Friday 24 July 2020

Upper Breast Hook | Installation

The upper breast hook needed some slight trimming to obtain a good fit, but it was pretty much good to go as it was. 

When happy that it was ready to install I drilled screw holes in the sheerclamp, with a deep bored countersink so I could plug the holes later. This was not for aesthetic reasons, but because I thought I would need to round over the edge at some stage and did not want to hit a screw head with the router bit.

I used a router to bore the holes, with a drill and countersink bit to cut holes for plugs at the same time. Here is the bit.

And here is one of the holes which it bored.

You can see how it has bored a deep countersink to accept a wooden plug.

Next I clamped the breast hook in place so I could mark where the pilot holes would be. Like this.

The breast hook must be very closely aligned to the sheerclamp, which means that the pilot holes for the screws must be very accurately marked and drilled.

Previous experience told me that using the bradawl would not be suitable. The slender point cannot be accurately centred in the screw holes.

Nor did I wish to place a screw in each hole and tap it with a hammer. This would dislodge the breasthook, even if only slightly, and the pilot holes would be in the wrong place.

I recalled that I had seen the solution to this problem on television some time ago, and Googled it to see if it was available. It was! It's called a Marxman and this is what it looks like.

You put the nozzle in the hole, and lightly press the base. It squirts a dry jet of fluorescent pigment through the screw hole and onto the surface to be drilled, exactly marking it out!

A quick trip to the local hardware store, and problem solved.

Pilot holes were drilled and the breast hook was test fitted, as here.

I have only one screwdriver which exactly fits the countersunk bronze wood screws which I am using. Here it is.

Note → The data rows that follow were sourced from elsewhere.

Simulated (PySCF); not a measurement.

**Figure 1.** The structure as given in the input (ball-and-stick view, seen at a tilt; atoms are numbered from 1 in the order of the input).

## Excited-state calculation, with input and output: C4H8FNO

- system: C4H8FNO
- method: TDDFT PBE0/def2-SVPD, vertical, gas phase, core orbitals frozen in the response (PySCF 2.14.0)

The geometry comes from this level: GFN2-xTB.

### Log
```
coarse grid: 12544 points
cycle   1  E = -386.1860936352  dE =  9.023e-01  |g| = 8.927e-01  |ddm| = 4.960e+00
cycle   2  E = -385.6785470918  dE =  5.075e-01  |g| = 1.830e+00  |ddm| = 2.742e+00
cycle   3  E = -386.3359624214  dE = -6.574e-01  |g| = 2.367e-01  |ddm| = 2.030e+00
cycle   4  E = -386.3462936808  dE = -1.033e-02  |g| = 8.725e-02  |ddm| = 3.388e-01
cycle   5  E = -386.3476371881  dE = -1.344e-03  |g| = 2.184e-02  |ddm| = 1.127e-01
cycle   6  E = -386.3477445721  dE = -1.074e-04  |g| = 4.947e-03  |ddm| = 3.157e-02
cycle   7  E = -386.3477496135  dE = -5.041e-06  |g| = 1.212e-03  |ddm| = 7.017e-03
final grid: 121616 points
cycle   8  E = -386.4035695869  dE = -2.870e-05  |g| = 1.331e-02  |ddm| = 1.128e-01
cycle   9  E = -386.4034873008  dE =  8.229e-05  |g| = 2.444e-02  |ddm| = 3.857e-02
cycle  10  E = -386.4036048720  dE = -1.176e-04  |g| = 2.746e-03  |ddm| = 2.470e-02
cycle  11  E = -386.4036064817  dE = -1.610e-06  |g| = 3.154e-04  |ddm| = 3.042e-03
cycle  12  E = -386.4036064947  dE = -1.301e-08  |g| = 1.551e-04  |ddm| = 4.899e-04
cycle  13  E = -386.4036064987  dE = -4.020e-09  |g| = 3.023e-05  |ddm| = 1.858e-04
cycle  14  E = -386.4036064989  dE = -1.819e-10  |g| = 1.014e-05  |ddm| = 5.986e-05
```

This tool once belonged to my grandfather. It is date stamped 1939, so it's been around a long while! It is also stamped with the 'broad arrow' mark of British ordnance, which means that it was Crown property and most likely used in military service. I always wonder about its history when I use it.

Happy with the fit I glued and screwed the upper breast hook in place and left it to cure, as here.

The forward deck looks a lot more neat and tidy now!